Controversial £40 charges for the external quality assurance of apprenticeship endpoint-assessment will start being phased out as soon as October, it has been confirmed.
The fees will end as the Institute for Apprenticeships and Technical Education hands over EQA responsibility for over 300 apprenticeship standards to Ofqual.
Federation of Awarding Bodies chief executive Tom Bewick has welcomed the news, but said the IfATE “must get better” at communicating how the transition will work so that “we avoid any further unnecessary complexity and confusion”.
In two Ofqual letters to EPA organisations seen by FE Week, 69 standards overseen by IfATE will transition “by November”, with a further 54 from January 2021 and the remaining standards by next summer.
Currently, Ofqual splits EQA duties with the IfATE and around 20 other employer bodies.
But under a new system confirmed last month, all quality assurance of apprenticeships without an intergraded degree will transfer to Ofqual and all EPA organisations will need to be “recognised” with them. The Office for Students is taking over EQA for integrated degree apprenticeships only.
The existing complex EQA system has come under heavy criticism for the variability in approaches. FE Week analysis last year found other EQA organisations were charging up to £179 per apprentice for the service, leading Bewick to liken the quality assurance market to “the Wild West”.
A spokesperson for IfATE, which runs EQA through contractor Open Awards and charges £40 for the job per apprentice, has confirmed Ofqual “will not charge for external quality assurance, so as standards transition the existing charge will be turned off”.
They added that the charge will cease for each apprenticeship standard on the day that they are transferred over to Ofqual.
The institute’s own delivery of EQA, originally conceived as a back-stop in the event of failure to secure a different organisation, is currently in use across around half of the nearly 600 standards.
The Institute must get better at communicating with the sector about how the EQA transition will be handled
The full transitioning of standards to Ofqual is planned to take two years, and those EPAOs starting with Ofqual from November have been given until the end of this month to apply to carry on doing EPA for their existing standards.

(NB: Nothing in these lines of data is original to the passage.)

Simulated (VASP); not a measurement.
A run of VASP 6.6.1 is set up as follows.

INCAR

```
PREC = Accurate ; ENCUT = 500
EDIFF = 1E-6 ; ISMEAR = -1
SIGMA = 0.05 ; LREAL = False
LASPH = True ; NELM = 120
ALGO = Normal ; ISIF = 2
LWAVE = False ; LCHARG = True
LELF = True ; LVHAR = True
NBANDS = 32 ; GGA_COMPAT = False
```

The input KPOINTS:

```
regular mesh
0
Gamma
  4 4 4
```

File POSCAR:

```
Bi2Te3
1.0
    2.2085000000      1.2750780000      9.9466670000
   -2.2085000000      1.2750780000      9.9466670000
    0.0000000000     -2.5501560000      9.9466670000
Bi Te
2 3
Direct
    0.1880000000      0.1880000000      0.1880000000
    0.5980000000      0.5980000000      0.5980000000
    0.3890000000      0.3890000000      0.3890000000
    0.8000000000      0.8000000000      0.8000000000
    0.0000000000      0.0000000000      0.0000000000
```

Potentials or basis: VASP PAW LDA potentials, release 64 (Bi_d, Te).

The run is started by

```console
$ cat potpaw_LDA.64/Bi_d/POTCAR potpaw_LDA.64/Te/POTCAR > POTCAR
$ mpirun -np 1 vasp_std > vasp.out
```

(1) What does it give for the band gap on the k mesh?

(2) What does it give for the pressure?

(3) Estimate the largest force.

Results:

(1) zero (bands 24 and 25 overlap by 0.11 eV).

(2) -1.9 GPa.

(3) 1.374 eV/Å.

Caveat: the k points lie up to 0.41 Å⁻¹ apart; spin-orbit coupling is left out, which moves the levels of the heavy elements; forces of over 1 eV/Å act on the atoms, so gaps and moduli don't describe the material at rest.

An awarding organisation being recognised by Ofqual means their qualifications can be considered for public funding to be taught in schools, colleges and other FE providers, and its certificates can carry the Ofqual logo.
Bewick, the boss of the Federation of Awarding Bodies which has many members as EPAOs, said: “I welcome the clarification about Ofqual not charging from as soon as October for the standards now in the process of migrating to them.
“However, the Institute must get better at communicating with the sector about how the EQA transition will be handled, so that we avoid any further unnecessary complexity and confusion.”
This, he added, should include the Treasury, which issues the charge, agreeing to end it all together by the end of March 2021.
Standards which are not assured by IfATE will be transferred over in the second transition year.
Ofqual has said it is “starting to engage with EPAOs who want to apply for Ofqual recognition” but, faced with a wave of applications, the watchdog has put up an advertisement for an “immediately available” financial and markets analyst to scrutinise the “financial suitability” of EPAOs.
The job, which will run on a fixed-term contract until March with a salary of up to £44,660 per year, involves analysing financial records and business proposals to “reach judgements about the overall financial suitability of applications”.
Candidates should be an “experienced analyst with a strong financial or accounting background who can review company business plans and finances from day one”.
Organisations applying to be recognised by Ofqual have to be able to prove they have “adequate financial reserves which will support the organisation through the lifecycle of a qualification” as well as accounting and financial monitoring systems either in place, or in development if it is a new awarding organisation.